Indian Women Sprint To 4x100m Relay Gold In Asia
India’s women’s 4x100m relay team beat China to win gold at the Asian Relay Championships, as the country finished with three medals.
43.85 seconds is not a long time. It is barely enough to check a phone notification. For India’s women sprinters, it was enough to beat China and take gold.
The Indian women’s 4x100m relay team won the biggest race of its campaign at the Asian Relay Championships 2026. Sravani Nanda, SS Sneha, Sudeshna Shivankar and Tamanna clocked 43.85 seconds, their season’s best.
That one run gave India gold, and a rare sprinting headline. The country finished with 3 medals overall, 1 gold, 1 silver and 1 bronze.
India’s sprint quartet gets it right
Relay races look simple from the stands. Four runners, one baton, one straight answer on the clock.
In truth, they are wonderfully cruel. One sloppy handover can undo months of training. One late acceleration can kill a medal chance.
India got the big things right in the women’s 4x100m final. The baton moved cleanly, the runners held rhythm, and the finish had enough bite.
China finished second in 44.09 seconds. Thailand took bronze in 44.11 seconds. That means India did not just win. It won with a little breathing space.
In sprint relay terms, 0.24 seconds over China matters. It shows sharper exchanges and stronger closing speed. It also tells the selection room that this unit deserves more races together.
Coach Martin Owens, working with the Reliance Foundation setup, guided the race plan. The final result suggests the team executed it with unusual calm.
Tamanna and Sneha double up
Tamanna and Sneha had the most productive Indian campaigns. Both ended with 2 medals each, a gold and a bronze.
Before the women’s 4x100m win, they helped India take bronze in the mixed 4x100m relay. That team included Animesh Kujur and Pranav Gurav.
India clocked 41.27 seconds in the mixed sprint relay. Thailand won gold in 41.14 seconds, while China took silver in 41.29 seconds.
That result was close, almost painfully close. India was only 0.02 seconds behind China for silver. In a relay, that is a blink, a lean, or a cleaner baton exchange.
Still, the bronze matters. Mixed relay events give coaches more options and athletes more pressure situations. They also reveal who handles the chaos well.
For Tamanna and Sneha, 2 medals in one meet is a fine statement. It shows they can return to the track and still produce.
That matters in championships, where recovery becomes a skill. The legs may feel heavy, but the call room does not care.
Mixed 4x400m adds silver
India’s third medal came in the mixed 4x400m relay. Tirthesh P Shetty, MR Poovamma, Bharat Sridhar and Neeru Pathak finished in 3:17.06.
That effort brought silver. Vietnam won gold, continuing its strong run in the longer relays.

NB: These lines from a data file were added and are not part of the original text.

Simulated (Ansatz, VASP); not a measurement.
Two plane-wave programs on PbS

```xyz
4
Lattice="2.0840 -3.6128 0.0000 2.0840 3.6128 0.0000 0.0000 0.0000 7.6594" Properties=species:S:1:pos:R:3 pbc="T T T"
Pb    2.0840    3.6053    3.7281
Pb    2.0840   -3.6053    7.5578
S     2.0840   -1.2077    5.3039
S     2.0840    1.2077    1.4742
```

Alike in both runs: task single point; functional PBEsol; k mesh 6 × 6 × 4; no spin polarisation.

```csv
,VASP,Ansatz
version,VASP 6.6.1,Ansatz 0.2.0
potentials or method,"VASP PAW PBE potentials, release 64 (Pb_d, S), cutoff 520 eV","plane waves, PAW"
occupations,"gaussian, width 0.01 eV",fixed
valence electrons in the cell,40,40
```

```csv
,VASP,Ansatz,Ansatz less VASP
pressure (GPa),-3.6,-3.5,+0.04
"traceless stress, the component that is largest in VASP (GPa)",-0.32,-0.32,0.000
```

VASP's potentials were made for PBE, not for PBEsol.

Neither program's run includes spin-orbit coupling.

The 4x400m relay asks a different question from the 4x100m. It is not only about raw speed. It tests pacing, patience and nerve under fatigue.
India’s mixed quartet did enough to keep the medal count moving. For a squad trying to build depth, that is not a small thing.
Poovamma’s presence also gave the team experience. Younger athletes often learn more in a championship relay than in weeks of ordinary training.
The mixed format has become more important across global athletics. It gives countries another medal route, but also exposes weak links quickly.
India will take encouragement from that silver. The time gives coaches a starting point, not a finish line.
4x400m teams miss the podium
The only real disappointment came in the traditional 4x400m relays. India could not turn those races into medals.
The women’s team of MR Poovamma, Rachdeep Kaur, Ansa Babu and Saloni Nagar finished fourth. Their time was 3:34.88.
Vietnam won that race in 3:31.16. The gap shows India still has work to do in the longer relay pool.
The men’s 4x400m team also missed out. Tirthesh P Shetty, Avinash Kumar, Suraj Alagar Raja and Bharat Sridhar clocked 3:05.33 and finished fifth.
Vietnam again took gold. Across these events, it looked sharper in the final lap and steadier through the middle phases.
For India, the 4x400m results will sting because the event has history here. Indian athletics has often looked to the long relay for pride.
But sport rarely moves in straight lines. A meet can bring gold in one lane and hard lessons in another.
This championship leaves India with both. The women’s 4x100m squad gave the country a bright sprinting result. The mixed teams showed useful range. The 4x400m teams showed where the next grind begins.
For ordinary fans, the message is simple. Indian athletics is no longer only about waiting for one star name. Relay teams are beginning to create their own moments. The hard part now is turning one fast evening into a reliable habit.